AN ESSAY
When I practiced law, I learned the real meaning of the word “unhappiness.” I have garbled memories about my months in practice. Impressions flitter back to me without warning. No matter how they reappear, they put a bitter taste in my mouth. They confirm to me that I made the right decision to abandon the legal profession. They remind me just how awful I felt every day in a law office.
Before I practiced law, I never thought much about the concepts “happiness” and “unhappiness.” In my young mind, happiness was uncomplicated; it simply meant that you generally “felt good” in your circumstances and that “nothing was wrong.” Applying that definition, “unhappiness,” too, was easy to understand. It was just the “opposite of feeling good.” “Unhappiness” depended on “happiness.” If I knew one, I could abstractly imagine the other. I never considered that “unhappiness” could have an independent meaning.
It does. The mere fact that the word “unhappiness” contains the word “happiness” does not mean that “unhappiness” depends on “happiness.” To the contrary, “unhappiness” is a unique, pervasive, all-consuming feeling of malaise that darkens your entire outlook on life. It is not merely the absence of happiness; it is much more. It is a poisonous, enervating, hopeless mental condition. When you are unhappy, life appears bleak and pointless. Days pass slowly, even torturously. You just want to lie down and go to sleep. You expect bad news at every turn. When you are unhappy, you do not think to yourself: “I am not happy.” You think: “I am unhappy; and unhappiness has nothing to do with happiness.”

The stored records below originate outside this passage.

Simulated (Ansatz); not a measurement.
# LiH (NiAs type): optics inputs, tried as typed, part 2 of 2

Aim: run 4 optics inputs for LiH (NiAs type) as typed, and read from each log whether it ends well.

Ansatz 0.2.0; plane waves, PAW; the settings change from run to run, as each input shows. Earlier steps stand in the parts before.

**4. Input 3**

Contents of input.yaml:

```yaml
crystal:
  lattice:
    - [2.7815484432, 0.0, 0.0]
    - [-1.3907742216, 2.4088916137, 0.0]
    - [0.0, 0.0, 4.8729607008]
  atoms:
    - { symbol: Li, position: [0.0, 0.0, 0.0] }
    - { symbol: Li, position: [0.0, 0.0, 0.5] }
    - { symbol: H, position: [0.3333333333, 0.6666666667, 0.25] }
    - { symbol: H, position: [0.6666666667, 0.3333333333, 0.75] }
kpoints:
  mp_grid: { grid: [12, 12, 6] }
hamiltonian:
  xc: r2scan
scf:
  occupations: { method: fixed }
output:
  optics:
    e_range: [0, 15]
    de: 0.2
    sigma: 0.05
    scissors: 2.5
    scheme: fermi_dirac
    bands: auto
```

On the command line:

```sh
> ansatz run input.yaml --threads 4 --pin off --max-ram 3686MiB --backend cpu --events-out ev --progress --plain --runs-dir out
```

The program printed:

Practicing law made me unhappy. I could not bear to get up in the morning. I would lie in bed and pray that the minutes on the clock would not pass. From the moment I walked into the office, difficulties arose. My supervisor would yell at me for failing to make a phone call or fax something. She would reject my explanations with vague advice, such as: “You need to do better, remember more and move faster.” Of course, she never told me how to make people answer the phone or return calls. Nor could she tell me how to make the U.S. Mail move more quickly. Whenever I mustered the effort to fulfill her requests, she had a fresh rebuke for me. She called me names and told me she would dock my pay if I kept “fucking things up.” I tried to emphasize that no one had trained me. She told me to train myself by reading a 900-page “best practices manual.”
I felt disillusioned. I entered law practice after a very successful law school career. I thought my academic success would carry over into practice. It did not. Whenever I talked about legal theory, I was told to be quiet and do “case management” instead. That meant making phone calls and setting up appointments with doctors and engineers. Law had nothing to do with my practice. It was an elaborate horse-trading game that happened to revolve around a courthouse. All the while, intimidating people besieged me from all sides. My own supervisor told me I was incompetent. My adversaries called our lawsuits “baseless, stupid and worthy of sanction.” I even made judges angry because my supervisor instructed me to file idiotic motions in court. In short, I was castigated for following orders as often I was for failing to follow them. It was classic Catch-22 material.
My life degenerated into pure negativity. Nothing ever felt right. No matter what I did, I expected to be insulted, censured or criticized. I never received even one encouraging word from anyone. I remember losing interest in everything, even things I really liked. My libido vanished. Lawyers in my firm sympathized with me. But they, too, endured the same hardships I did; they had little time to worry about me.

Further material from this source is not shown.